Who would have guessed 12 months ago we would finish the year still dealing with record-low oil prices, along with the prospect of negative interest rates and a majority Liberal government in Ottawa?
The fall in commodity prices …
It’s been roughly 15 months since the price on a barrel of oil began its slide. These days, it’s down about 70 per cent from its peak in September 2014. The pundits expect these price pressures to persist through 2016 due to a continued overabundance of global supply.
The affect on Canada’s oil sands has been in the news all year. Refining bitumen into something usable just isn’t economically feasible at these prices. But oil isn’t the only commodity facing falling market prices.
Over the past decade, commodities took off with a dizzying assortment of investments around the world to feed China’s seemingly insatiable demand for mineral and metals. The Asian nation appeared to cement its position as the world’s offshore factory.
But guess what? The Chinese juggernaut is satiable after all. Economic growth in China has slowed. After a decade of rampant resource exploration and development to feed the beast, the market is now faced with a loss of appetite.
In Canada, the first places to feel the pinch of lower demand are of course communities that rely on local resource exploration and development, like in northern Alberta with the oil sands, or northern Ontario with gold and other metals.

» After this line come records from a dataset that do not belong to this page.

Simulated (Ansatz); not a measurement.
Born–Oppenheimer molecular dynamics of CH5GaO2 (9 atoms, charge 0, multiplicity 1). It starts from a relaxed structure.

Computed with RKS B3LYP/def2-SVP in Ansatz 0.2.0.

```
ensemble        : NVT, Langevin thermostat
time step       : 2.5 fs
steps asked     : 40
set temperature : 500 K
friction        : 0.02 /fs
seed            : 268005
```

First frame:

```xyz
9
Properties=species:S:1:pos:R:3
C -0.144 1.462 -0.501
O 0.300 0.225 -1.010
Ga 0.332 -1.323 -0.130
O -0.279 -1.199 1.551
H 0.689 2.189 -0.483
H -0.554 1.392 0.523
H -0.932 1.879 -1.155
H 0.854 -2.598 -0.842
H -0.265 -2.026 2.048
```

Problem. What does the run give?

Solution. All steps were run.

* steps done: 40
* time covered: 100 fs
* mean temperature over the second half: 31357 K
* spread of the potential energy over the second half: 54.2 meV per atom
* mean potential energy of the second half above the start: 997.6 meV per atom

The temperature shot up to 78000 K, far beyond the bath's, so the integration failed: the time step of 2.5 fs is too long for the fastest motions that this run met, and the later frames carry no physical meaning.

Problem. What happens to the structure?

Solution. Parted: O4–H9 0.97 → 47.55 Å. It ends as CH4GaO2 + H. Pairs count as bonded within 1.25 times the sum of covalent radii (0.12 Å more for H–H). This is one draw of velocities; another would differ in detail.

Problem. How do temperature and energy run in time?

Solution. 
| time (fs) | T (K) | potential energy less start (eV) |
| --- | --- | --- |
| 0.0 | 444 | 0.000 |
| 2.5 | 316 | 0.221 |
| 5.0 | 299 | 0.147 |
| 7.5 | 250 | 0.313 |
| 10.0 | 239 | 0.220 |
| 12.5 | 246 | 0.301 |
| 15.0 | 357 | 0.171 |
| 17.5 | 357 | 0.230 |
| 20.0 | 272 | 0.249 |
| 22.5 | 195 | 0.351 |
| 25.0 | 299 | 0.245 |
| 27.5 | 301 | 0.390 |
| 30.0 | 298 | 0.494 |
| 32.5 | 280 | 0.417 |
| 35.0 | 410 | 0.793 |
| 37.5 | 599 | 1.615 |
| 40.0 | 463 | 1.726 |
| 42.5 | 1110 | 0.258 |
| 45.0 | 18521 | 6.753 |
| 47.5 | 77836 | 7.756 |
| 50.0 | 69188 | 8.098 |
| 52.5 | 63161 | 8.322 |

As local job opportunities dry up, people have less money to spend and are likely to move elsewhere. This depresses the local economy and the local real estate market.
Bigger urban centres feel the pinch, too. Calgary’s office market, for example, is suffering as resource companies scale back their head-office operations.
And its impact on labour
I’ve written before about the “fly in, fly out” lifestyle, in which people from economically depressed regions of the country, such as the Maritimes, flocked to new opportunities out West when the oil patch was riding the bull. Now, they have a reason to look for opportunities closer to home.
This can only be a good thing in the long run, with a Liberal government that has promised to reinvigorate local economies with new infrastructure investments. In the short term, however, cross-country commuters may be out of work for a while.
You might also think a pullback in the oil sector would be a bit of a boon for other industries in Western Canada, long-starved for human capital. But I had a conversation recently that suggested otherwise.
After years accustomed to high salaries in the oil patch, many people are reluctant to take lower-paying jobs in other sectors. They’d rather sit tight and live on their savings in the hope a recovery in oil prices will bring their old job back.
But people living off savings aren’t likely to spend too much. Reduced consumer spending again hits local businesses and the local housing market.
Near nominal interest rates
The effect of current interest rate policy through 2016 will be to maintain historically low mortgage rates. This will continue to attract investor attention to commercial real estate. It will likely also help to keep capitalization rates at relatively low levels, as alternative investments remain unattractive for many investors.
Low capitalization rates aren’t attractive to all investors. These historically low rates will keep many investors who are less risk-tolerant out of the commercial real estate market. Returns are too low to warrant their risk, versus the much more competitive marketplace from institutional investors.
The clean sweep away from conservative governments
Over the past year, we’ve seen more activist parties elected in many provinces, not just in Ottawa. But it’s the federal Liberal party that’s spearheading a new era of infrastructure spending, income tax policy and refugee resettlement.
The biggest impact on real estate will of course come from the infrastructure spending part of this activist equation. This will create manufacturing demand and construction employment.
In those areas where an infrastructure project takes place, there will also be increased demand for office and industrial space for the engineering and construction office staff.
And there you have it
Year 2015 was one of unexpected political change and economic rebalancing as global economies continued to struggle to find a stable, sustainable footing. With its fortunes wound so tightly with commodities markets, Canada is helplessly along for the ride.
We’ll see in 2016 if the spending plans of the new government make a positive difference, but it’s the macro-economic factors at play with global commodity prices that promise to have the greatest impact.